This could of course have happened without jpeg. If Gif or PNG or SVG had enfolded itself in alliances with browser standards, social network APIs and Nikon and Apple production practices, maybe the same practices and imag(in)ings would have appeared, but they didn’t. Locked in like VHS rather than Betamax, jpeg is the transparent standard through which we imag(in)e. The jpeg protocol needs to be seen as setting practices as well as images in motion (this is at the heart of my use of imag(in)ing as a concept).

The stuff of protocol

Daniel Miller is quite clear: “nowhere in this volume [Stuff] will you find any attempt at a definition of that term… Stuff as a term serves just fine” (pp1-2). He explores whether an email or fashion can be seen as ‘stuff’ but is more concerned with tracing how stuff works rather than pinning it down. He says his project is one of ‘extreme particularism’ (p21). (Perhaps, picking up on John Law’s call for a modest sociology, one could advocate an ‘extreme parochialism’.) By looking at the small and the intimate he finds ways into the general. This is not a reductionism or a form of foundationalism. Just as in object-oriented philosophy, the universal and the particular are inseparable. “I desire to be an extremist,” he says, a position which represents, “a commitment to keep in touch simultaneously with the extremes of universalism and particularism in modern life” (p9).

This is the importance of ‘stuff’, a concept that partly because of the connotations of inanity, allows us to concentrate on the specific, local workings of the material (or in terms of software and protocol, the immaterial) without recourse to the ‘depth ontology’ (p16) of semiotic models. Rather, just like all object-oriented approaches, one is able to look at how the particular (clothing/protocol) fashions relations at the particular and the universal ‘levels’ (sic). As Miller says: “In many respects stuff actually creates us in the first place” (p10).

This relationship between the particular and the universal is at the heart of my exploration of jpeg. The jpeg (particular) and the scopic regime (universal) must be held simultaneously if we are to address distributed imag(in)ing. This is not a matter of oscillating between the macro and the micro, let alone looking to position one pole as the determinant or foundation. Rather it is to address the relationship between the jpeg-stuff and the distributed scopic regime as a fractal relationship where each is enfolded and infolded in practice and needs to be similarly addressed in terms of our analysis.

Miller’s embracing of the common language of ‘stuff’ opens up those folds by opening up the subject-object, object-thing terminology. Miller does this not to prove some theoretical or philosophical point but to concentrate on the empathy and understanding. As he says: “The aim of anthropology [even an anthropology of protocol] is to take any such pure, clean philosophy and drag it back down to the valley, to the muddy terrain of particularity and diversity” (p41).

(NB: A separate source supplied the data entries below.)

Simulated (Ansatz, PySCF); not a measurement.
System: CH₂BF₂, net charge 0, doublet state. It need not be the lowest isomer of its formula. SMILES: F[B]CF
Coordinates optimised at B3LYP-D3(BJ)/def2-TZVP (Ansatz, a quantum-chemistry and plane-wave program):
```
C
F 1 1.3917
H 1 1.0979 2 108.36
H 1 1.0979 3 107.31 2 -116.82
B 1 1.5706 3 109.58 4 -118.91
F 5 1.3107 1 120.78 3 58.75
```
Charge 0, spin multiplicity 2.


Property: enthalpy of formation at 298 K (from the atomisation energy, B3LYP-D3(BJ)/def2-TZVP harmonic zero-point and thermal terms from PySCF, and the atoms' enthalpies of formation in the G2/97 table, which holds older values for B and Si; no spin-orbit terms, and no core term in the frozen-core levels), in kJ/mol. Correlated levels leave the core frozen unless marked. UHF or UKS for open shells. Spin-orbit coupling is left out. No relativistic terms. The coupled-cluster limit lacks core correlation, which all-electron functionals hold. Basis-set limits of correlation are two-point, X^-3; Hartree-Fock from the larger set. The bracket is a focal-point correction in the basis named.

Google and the eccentric’s apartment

Google’s servers are full of rags ‘n refuse. So are Yahoo’s, Twitter’s and Facebook’s. Across the Live Web we leave behind and they hoover up. They stockpile our refuse in their server farms like an eccentric recluse stockpiling New York Times in his apartment. News both mainstream and citizen, snapshots and doodles, post-it notes and birthday cards, messages and reminders, diary entries and details piled high. Dumped in databases just as the eccentric piles information on top of mementos, rubbish on top of value, the personal on top of the social.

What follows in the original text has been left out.